The Toyota Crown is a longstanding Toyota nameplate known around the world since 1955, but it was retired in the U.S. in 1972. It returns in 2023 as Toyota’s premium sedan, but it’s no rebadged Avalon.
The Crown has been rebuilt from the ground up and Toyota makes a compelling case to capture the shrinking sedan market with this very appealing offering. I think they’ve made a great strategic choice in the design of the Crown that could make it a huge hit. Here’s why.
Toyota Crown Has a High Seat Position
The market has spoken and people want crossovers/SUVs. But as these vehicles become larger and taller, it has become more of a challenge for some people to enter and exit. The Crown has found the sweet spot for drivers who find it difficult to drop down into a seat and pull themselves out, as well as those who no longer want to pull themselves up and into a taller vehicle.
I’m curious how the Crown stacks up to the Corolla Cross which I checked out a few months ago in regards to seat height. The Crown is 4-inches taller than the Camry but the internal dimensions are what truly matter. I’d say the Crown ride height is slightly taller than the Corolla Cross but not much.
The Toyota Crown is a premium upgrade over the Corolla in all ways so don’t get that twisted.

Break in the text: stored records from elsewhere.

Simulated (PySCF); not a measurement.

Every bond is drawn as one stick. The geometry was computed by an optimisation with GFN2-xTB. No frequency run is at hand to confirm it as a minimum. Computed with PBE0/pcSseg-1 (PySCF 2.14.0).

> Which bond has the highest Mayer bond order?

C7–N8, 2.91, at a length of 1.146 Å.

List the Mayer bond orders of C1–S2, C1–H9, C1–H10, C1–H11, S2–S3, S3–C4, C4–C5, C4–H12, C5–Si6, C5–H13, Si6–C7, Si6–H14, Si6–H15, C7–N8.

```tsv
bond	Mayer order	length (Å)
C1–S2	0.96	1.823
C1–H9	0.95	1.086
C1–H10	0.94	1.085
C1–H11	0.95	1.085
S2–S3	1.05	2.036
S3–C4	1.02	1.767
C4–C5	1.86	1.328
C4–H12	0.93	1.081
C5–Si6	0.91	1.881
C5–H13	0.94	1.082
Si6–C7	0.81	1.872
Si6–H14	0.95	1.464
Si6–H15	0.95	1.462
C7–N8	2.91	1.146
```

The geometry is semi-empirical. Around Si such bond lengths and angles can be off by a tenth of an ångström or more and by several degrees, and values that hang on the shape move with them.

The Hybrid Max Performance Drivetrain
Hybrids don’t have the same performance driven reputation that all-electric vehicles do, but the new Hybrid Max drivetrain that is exclusively available in the Platinum grade Crown sports 340 horsepower due to a 2.4L turbo gas engine that is coupled to a rear eAxle.
This combo is mated to a direct 6-speed transmission which promises to be a very sporty ride.